Federal Electricity Regulators Let Stand Largest Market Manipulation Since Enron: Every Family’s Utility Bill in New England Will Rise by $110

Federal Electricity Regulators Let Stand Largest Market Manipulation Since Enron: Every Family’s Utility Bill in New England Will Rise by $110

Statement by Tyson Slocum, Energy Program Director for Public Citizen

In one of the most brazen regulatory failures in recent American history, the Federal Energy Regulatory Commission (FERC) split 2-2 and refused to address allegations raised by Public Citizen, the Connecticut Attorney General and others that a private equity firm manipulated a New England power auction earlier this year. The result of the alleged manipulation raised prices by $1.4 billion, leaving every household to pay $110 in higher utility bills.

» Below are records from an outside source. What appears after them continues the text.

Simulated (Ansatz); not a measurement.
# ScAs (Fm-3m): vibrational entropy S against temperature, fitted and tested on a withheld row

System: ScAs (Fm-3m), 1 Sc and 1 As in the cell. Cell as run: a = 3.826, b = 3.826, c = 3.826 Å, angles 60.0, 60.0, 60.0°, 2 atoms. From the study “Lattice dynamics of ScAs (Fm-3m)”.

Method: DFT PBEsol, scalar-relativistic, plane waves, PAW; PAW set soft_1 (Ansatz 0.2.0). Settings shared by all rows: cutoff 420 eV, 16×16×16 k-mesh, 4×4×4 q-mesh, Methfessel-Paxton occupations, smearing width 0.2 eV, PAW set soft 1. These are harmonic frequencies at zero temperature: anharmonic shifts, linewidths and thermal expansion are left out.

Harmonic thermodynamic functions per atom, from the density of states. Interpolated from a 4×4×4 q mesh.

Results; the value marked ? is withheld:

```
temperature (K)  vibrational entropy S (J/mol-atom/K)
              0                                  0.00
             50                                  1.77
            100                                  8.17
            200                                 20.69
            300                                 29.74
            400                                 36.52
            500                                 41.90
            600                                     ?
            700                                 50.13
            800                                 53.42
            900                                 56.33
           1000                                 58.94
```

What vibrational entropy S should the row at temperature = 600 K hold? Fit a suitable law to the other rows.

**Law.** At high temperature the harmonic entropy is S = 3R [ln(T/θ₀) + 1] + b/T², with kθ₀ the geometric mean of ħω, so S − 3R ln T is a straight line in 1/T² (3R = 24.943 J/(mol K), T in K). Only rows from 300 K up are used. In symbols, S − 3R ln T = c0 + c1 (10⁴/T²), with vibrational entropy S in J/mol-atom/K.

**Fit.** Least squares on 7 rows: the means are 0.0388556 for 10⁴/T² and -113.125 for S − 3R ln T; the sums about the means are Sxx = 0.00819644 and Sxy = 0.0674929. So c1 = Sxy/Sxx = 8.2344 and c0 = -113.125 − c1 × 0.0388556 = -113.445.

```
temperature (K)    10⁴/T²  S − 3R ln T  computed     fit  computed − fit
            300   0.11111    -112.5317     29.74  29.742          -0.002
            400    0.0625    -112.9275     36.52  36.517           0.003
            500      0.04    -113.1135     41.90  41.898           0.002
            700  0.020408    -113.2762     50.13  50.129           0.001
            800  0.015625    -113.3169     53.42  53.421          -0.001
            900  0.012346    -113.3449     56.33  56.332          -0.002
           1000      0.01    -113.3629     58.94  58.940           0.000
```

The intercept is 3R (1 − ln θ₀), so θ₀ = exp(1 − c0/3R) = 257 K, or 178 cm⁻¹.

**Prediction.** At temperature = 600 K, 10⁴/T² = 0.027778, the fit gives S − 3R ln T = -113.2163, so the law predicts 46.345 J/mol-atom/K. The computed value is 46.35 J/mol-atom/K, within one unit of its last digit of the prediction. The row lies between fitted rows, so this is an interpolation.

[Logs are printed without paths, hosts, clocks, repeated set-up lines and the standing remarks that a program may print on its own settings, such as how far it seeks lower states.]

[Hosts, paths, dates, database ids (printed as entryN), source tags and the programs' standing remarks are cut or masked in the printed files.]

Power prices are therefore threatened not by U.S. Environmental Protection Agency rules (as some industry spokespeople have claimed), but by the failure of FERC to enforce rules restricting market manipulation.

Once a year, the New England Independent System Operator (ISO-NE), the private group overseeing the region’s deregulated power market, holds a capacity market power auction in an effort to procure adequate supplies three years in advance. Prior to this year’s auction, Energy Capital Partners, a private equity firm founded by former Goldman Sachs bankers, purchased Brayton Point, a large power plant in New England.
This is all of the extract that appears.